Born in 1961, Obama’s early childhood occurs amid the backdrop of the civil rights movement, which included the passing of the Voting Rights Act in 1964 and the end of Jim Crow laws and segregation in the American South. Especially in describing his grandparents, Obama references the optimistic and progressive spirit of the era. Also pertinent for Obama’s family at this time was the first few years of Hawaiian statehood (Hawaii entered the union as a state in 1959). Obama’s father (who was Kenyan) lived in Hawaii and got married to Obama’s mother in the years before Kenya declared its independence from Britain. He returned to Kenya to serve in its new democratic government as the finance minister. However, throughout the time he was working for the government, the first president, Jomo Kenyatta, instituted one-party rule, and his government was widely considered corrupt and autocratic. Kenyatta died several years before Obama’s father died (1978 and 1982, respectively), though questions of corruption continued (and still continue) to plague the country after Kenyatta’s death. As a young adult, Obama worked as a community organizer in Chicago at the height of the crack cocaine epidemic, at the same time as Chicago’s manufacturing jobs were disappearing. This led to an increase in poverty and gang violence, though the era also saw attempts to reinvigorate Chicago’s South Side with urban renewal projects and public housing. The 1983 election of Chicago’s first Black mayor, Harold Washington, gave Black residents hope for a better future. Though as Obama details in his memoir, Harold’s sudden death in 1987 dashed many of these hopes.
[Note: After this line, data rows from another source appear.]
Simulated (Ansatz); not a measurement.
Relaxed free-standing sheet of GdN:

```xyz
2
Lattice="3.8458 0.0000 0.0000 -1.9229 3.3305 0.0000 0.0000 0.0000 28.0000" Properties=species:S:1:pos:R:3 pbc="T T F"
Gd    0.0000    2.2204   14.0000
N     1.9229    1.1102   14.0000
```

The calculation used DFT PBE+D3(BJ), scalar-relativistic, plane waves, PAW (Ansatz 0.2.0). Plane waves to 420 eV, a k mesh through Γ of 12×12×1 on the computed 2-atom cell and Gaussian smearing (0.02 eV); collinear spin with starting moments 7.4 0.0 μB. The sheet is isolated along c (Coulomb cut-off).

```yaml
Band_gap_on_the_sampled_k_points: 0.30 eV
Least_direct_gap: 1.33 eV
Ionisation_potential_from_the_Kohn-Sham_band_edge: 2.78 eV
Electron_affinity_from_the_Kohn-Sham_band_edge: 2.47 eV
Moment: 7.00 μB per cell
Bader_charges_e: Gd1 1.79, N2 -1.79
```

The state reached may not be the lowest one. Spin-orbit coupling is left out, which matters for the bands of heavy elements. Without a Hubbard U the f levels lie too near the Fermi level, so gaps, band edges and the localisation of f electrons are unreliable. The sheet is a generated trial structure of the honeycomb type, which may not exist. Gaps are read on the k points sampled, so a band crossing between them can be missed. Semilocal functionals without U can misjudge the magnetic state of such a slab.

Other Books Related to Dreams from My Father

In the 2004 forward to Dreams from My Father, Obama notes that the policy agenda accompanying the topics in his memoir are a subject for another book. In 2006, Obama published The Audacity of Hope on that very subject. Formative books and authors that Obama mentions in his memoir include the works of James Baldwin (If Beale Street Could Talk; Go Tell It on the Mountain), Ralph Ellison’s Invisible Man, and The Autobiography of Malcolm X. Obama’s Kenyan uncles, meanwhile, prefer the works of the Nigerian novelist Chinua Achebe, best known for his novel Things Fall Apart. Given Obama’s leap into politics after the publication of his memoir, Dreams from My Father is considered a political memoir and shares similarities with other memoirs written by political figures, including those by Bill Clinton (My Life), Condoleezza Rice (Extraordinary, Ordinary People: A Memoir of Family), and Elizabeth Warren (A Fighting Chance). Associate Justice Sonia Sotomayor has also been open about the fact that Dreams from My Father directly inspired her own memoir, My Beloved World. Becoming, Mr. Obama’s wife, Michelle Obama’s, own memoir, continues the story of the Obamas’ life after the events of Dreams from My Father ends. It also offers an intimate portrait of the South Side of Chicago, where she grew up and where Mr. Obama spent his years as a community organizer.
Key Facts about Dreams from My Father
  • Full Title: Dreams from My Father
  • When Written: 1990-1994
  • Where Written: Chicago
  • When Published: 1995
  • Literary Period: Contemporary
  • Genre: Memoir
  • Setting: Hawaii, California, New York, Chicago, and Kenya
  • Climax: Barack cries at his father’s grave.
  • Antagonist: Though there’s no clear-cut antagonist, Obama struggles with racism—and, at times, his father—throughout the memoir.
  • Point of View: First Person

Extra Credit for Dreams from My Father

Mic Drop. In addition to receiving favorable reviews for the print edition, Dreams from My Father has won one award of a different kind. The 2006 audiobook, narrated by Obama himself, won a Grammy Award for Best Spoken Word Album.

Modern Art. The Obamas attracted attention during their time at the White House for requesting modern art to hang, something no other president or first family had done. Later, the National Portrait Gallery commissioned famous contemporary artists Kehinde Wiley and Amy Sherald to paint the Obamas’ official portraits—the first Black artists to paint official portraits of a president or first lady.